The exceptional feature of this earthquake was the damaging tsunami that followed it. Hawaii is a frequent recipient of tsunamis from earthquakes around the Pacific Rim, but rarely does it experience tsunamis from the numerous earthquakes generated within the islands of the State of Hawaii. This particular tsunami consisted of five or more distinct waves. It was the only locally generated destructive tsunami in Hawaii in the twentieth century. It killed two people at Halape, where it reached a height of twenty-five feet and caused property damage.
Tsunami damage was also severe at Honuapo, with twenty-foot waves. At one site a mile east of Halape a height of forty-five feet was recorded. Farther away, across the Pacific, the tsunami impacted Alaska, California, Japan, Okinawa, Samoa, as well as the islands of Johnston and Wake. A one-foot wave struck Oahu thirty minutes after the earthquake. This same wave height was recorded at Los Angeles more than six hours after Oahu, representing a tsunami speed of 350 mph. In Japan, eight hours after the earthquake, a wave height of two feet was registered.
Questions were raised by geologists in the wake of the earthquake concerning the origin of the tsunami. Why was there a tsunami following this particular earthquake and not after many others? Kalapana’s predecessor, the 1868 quake, was investigated again in search of an answer. Its epicenter had been near that of the 1975 earthquake. They found that it had triggered a landslide on the slopes of Mauna Loa, close to the places affected by the 1975 event, that it had destroyed a village, killing many people and animals, and that it had triggered a tsunami. The final confirming data came from measurements of a slump that was known to exist on the south flank of Kilauea Volcano, an area close to the epicenters of both the 1868 and 1975 events.

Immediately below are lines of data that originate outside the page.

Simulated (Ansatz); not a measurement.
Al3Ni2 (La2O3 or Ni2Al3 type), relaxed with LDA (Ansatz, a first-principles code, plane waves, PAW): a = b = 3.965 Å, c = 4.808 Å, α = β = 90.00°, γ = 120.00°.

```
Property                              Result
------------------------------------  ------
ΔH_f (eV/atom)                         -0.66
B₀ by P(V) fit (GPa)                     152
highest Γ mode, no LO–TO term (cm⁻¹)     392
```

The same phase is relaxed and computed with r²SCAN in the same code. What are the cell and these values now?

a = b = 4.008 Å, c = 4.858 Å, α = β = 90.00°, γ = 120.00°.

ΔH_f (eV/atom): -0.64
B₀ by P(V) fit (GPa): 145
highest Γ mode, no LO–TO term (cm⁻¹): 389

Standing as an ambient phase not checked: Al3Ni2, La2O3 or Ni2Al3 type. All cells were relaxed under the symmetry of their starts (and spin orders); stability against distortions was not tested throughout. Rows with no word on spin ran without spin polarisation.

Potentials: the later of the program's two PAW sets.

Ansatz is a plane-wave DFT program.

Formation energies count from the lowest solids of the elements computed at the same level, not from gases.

The slump was found to move regularly in a southerly direction at a rate of four inches annually. From time to time it had an acceleration in its movement, perhaps triggered by an earthquake, and masses of rock rushed down into the sea, creating a tsunami. This was what happened in 1968 and 1975, just as had occurred in the Grand Banks, Nova Scotia, earthquake and landslide on November 18, 1929. Since the events of 1975, geologists have concluded that these recurring slumps are essential stages in the life of volcanic islands. They apply therefore to the entire landscape of the state of Hawaii.
The impact of the combined earthquake and slump on Kilauea Volcano was to distort its southern flank. Both vertical and horizontal displacements occurred, some by as much as ten feet. There were numerous ground cracks and new fault lines were exposed. Roads in the Hawaii Volcanoes National Park were damaged by extensive ground cracking. Landslides occurred on Coast Road. Some displacements of faults caused substantial subsidence, as much as eleven feet in the vicinity of Halape. Farther inland an almost continuous zone of ground was observed cracking and faulting, with five-foot vertical offsets in places, over an area of fifteen square miles.
A large part of the coastal area between Cape Kumukahi and Punaluu subsided during or soon after the earthquake. A leveling survey of the bench marks near the Keauhou tidal gauge indicated that the coast had subsided by about ten feet. At the location where two lives were lost there had been a group of thirty-two campers spending the night at the base of a large cliff near Halape. They woke up when a small earthquake shook their place shortly before the main one and decided to move closer to the ocean. As the main quake hit, nineteen of the thirty-six suffered injuries tying to escape both the rocks falling down and the tsunami waves from the ocean.